Counsel for Defendants: Michael A. Schoenberg, Esq., and Ross J. Kartez, Esq, of Ruskin Moscou Faltischek P.C.; Victor J. Molina, Esq., and Benjamin Sharav, Esq. of the Law office of Victor J. Molina
Anar Rathod Patel, J.
The following e-filed documents, listed by NYSCEF document number (Motion 003) 52—57, 65—68, 90 were read on this motion to/for DISMISSAL.
The following e-filed documents, listed by NYSCEF document number (Motion 004) 58—61, 69—72, 91 were read on this motion to/for DISMISSAL.
This matter arises from Defendants' alleged unlawful concerted actions to defraud Plaintiff and breach the provisions of the Payroll Services Conversion Agreement dated March 31, 2021 ("the CBA"). NYSCEF Doc. No. 50 at ¶ 1 (Am. Compl.).[FN1] Plaintiff ADP, Inc. ("ADP" [*2]or "Plaintiff") is a Delaware corporation with its principal place of business in Roseland, New Jersey. Id. at ¶ 16. Defendants E. Armada Inc. ("Armada") and GMC Capital Management Corp. ("GMC") are accounting services providers incorporated in New York. Id. at ¶¶ 17, 19. Armada voluntarily dissolved on September 27, 2022. Id. at ¶ 18. Defendants Guillermo Manuel Concepcion ("Guillermo") and Anthony Manuel Concepcion ("Anthony") (collectively, with Defendants Armada and GMC, the "New York Defendants") were owners and operators of Armada and are residents of New York. Id. at ¶¶ 21—22. Guillermo was an officer of Defendant GMC. Id.
Defendants Quality Professional Services Inc. ("QPS") and Quality Multi Services ("QMS") are accounting services providers incorporated in New Jersey. Id. at ¶¶ 32, 34. Plaintiff refers to Defendant "QMS" as "d/b/a and/or alter ego of QPS," but Plaintiff registered QMS and QPS as separate entities in its databases. Id. at ¶ 34. Defendant Estephany Reyes ("Reyes") "holds herself out as the owner" of QPS and is a resident of New Jersey. Id. at ¶ 35. Defendant Anibelca Ramirez ("Ramirez") (collectively, with Defendants Reyes, and QPS, the "New Jersey Defendants") is "the true owner and operator of QPS" and a resident of New Jersey. Id. at ¶ 36.

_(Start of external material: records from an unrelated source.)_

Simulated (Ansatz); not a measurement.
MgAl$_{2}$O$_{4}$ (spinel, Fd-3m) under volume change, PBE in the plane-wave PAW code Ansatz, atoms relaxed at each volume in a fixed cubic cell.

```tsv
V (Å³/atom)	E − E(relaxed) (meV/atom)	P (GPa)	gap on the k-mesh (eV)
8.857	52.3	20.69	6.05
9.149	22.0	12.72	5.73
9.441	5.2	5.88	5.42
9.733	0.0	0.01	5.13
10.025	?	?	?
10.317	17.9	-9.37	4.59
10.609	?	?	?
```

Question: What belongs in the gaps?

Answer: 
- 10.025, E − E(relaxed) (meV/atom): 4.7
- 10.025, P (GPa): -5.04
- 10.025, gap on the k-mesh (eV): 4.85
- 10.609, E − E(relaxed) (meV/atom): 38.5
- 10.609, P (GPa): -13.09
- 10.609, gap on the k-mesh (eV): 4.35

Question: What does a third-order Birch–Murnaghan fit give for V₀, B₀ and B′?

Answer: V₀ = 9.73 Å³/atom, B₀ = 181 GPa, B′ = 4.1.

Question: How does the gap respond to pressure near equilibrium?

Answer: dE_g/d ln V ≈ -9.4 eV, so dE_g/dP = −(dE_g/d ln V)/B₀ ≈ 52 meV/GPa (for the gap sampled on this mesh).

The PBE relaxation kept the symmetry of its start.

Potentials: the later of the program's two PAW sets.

[FN2] and Procedural History
Defendants GMC, QMS, and QPS were registered participants in Plaintiff's referral programs and received referral fees when they referred clients to ADP. Id. at ¶ 56. Plaintiff's On-Line Referral Rewards Program (the "Referral Program") requires parties to agree to its terms and conditions. Id. at ¶¶ 57, 59—60. Through this referral program, parties offered their respective client bases to Plaintiff for acquisition. Id. at ¶ 76. When acquiring a payroll client base, such as here, Plaintiff obtains the exclusive right to convert the entire payroll and related processing client base of the seller under the CBA. Id. As consideration, Plaintiff pays the seller a fee based on the anticipated yearly revenue of the clients successfully converted to Plaintiff's payroll client base multiplied by a factor determined by Plaintiff ("CBA Multiplier"). Id. at ¶¶ 76, 78. The amount of the CBA Multiplier depends on the size of the seller's client base—the larger the client base, the higher the CBA Multiplier. Id. at ¶ 79.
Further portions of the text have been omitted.